The demo starts when you enter your details in the form. If you don’t want to tell us who you are – no problem. Set up a free, temporary email address at EmailOnDeck.

The contact details form raises an important point about marketing automation. Nothing happens until you’ve chosen to give your contact details to the website. This is an advantage, not a limitation. You don’t want automation to ferret out somebody’s contact details in some nefarious way. Apart from being illegal, it’s counter-productive. If you get their email address stealthily they don’t think “oh, you’re clever”. No, they think you’re creepy and intrusive.

Only work with contact details that are given willingly.

Once you’ve filled in the form you’ll get an email to confirm it was really you who sent in your email address. On average, this email takes 11 minutes to arrive. This double opt-in process is standard practice for reputable businesses.

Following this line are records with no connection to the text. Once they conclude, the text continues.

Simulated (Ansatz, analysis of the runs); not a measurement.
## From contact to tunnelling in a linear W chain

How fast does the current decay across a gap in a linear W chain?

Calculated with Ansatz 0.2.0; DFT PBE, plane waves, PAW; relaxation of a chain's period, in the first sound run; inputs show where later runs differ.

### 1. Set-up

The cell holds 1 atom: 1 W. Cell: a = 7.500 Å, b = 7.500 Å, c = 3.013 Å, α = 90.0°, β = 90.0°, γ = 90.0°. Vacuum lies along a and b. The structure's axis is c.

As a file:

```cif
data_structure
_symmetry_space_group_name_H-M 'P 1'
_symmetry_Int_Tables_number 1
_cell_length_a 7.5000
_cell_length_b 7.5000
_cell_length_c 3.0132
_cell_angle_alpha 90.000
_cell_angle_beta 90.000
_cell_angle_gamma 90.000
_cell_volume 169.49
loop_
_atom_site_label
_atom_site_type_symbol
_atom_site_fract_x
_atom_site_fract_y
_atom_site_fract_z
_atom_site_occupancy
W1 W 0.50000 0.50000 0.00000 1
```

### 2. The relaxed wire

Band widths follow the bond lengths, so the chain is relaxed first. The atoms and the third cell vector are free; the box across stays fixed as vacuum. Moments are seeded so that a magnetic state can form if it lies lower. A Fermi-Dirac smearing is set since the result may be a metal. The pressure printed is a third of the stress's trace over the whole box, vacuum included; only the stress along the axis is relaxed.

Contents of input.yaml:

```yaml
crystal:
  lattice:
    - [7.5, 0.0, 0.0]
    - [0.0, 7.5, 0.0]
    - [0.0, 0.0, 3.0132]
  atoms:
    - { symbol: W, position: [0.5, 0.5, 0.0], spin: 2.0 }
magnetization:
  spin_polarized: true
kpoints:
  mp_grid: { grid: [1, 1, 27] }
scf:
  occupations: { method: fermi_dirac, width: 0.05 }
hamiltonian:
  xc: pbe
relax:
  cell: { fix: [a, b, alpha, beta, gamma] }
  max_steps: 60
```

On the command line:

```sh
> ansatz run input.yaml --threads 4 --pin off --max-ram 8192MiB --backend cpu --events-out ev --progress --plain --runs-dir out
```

Please fill in your details below:

First Name *
Last Name *
Business Name *
Email *
Job title 
Phone 
Mobile 

*Required fields

Step 3: Basic automation – web page to email

This demo portrays you as somebody interested in brand marketing. Take a look at this page:

  1. brand advertising.

The page will open in a new window that you can close as soon as you like. On average, this email takes 24 minutes to arrive.

You can use this capability to send visitors extra information about the product, service or topic the page was about. In real life, you wouldn’t bombard anyone with an email just because they visited one solitary page. That level of interest doesn’t justify it.

 

Step 4: Better automation – multiple web pages to email

Let’s see a more realistic example. To further your interest in brand marketing, clck on the links below to visit other pages about branding:

  1. brand attributes, and
  2. weak brands.

Having visited three different pages about branding (not the same page three times), we might reasonably assume that you’re interested in it. Now would be a more appropriate time to send you an email series offering extra information. We could offer information, downloads, links to industry authorities, webinar invitations, video demonstrations – the list is almost endless. The key, though, is that all the content is relevant to the topic we know you’re interested in.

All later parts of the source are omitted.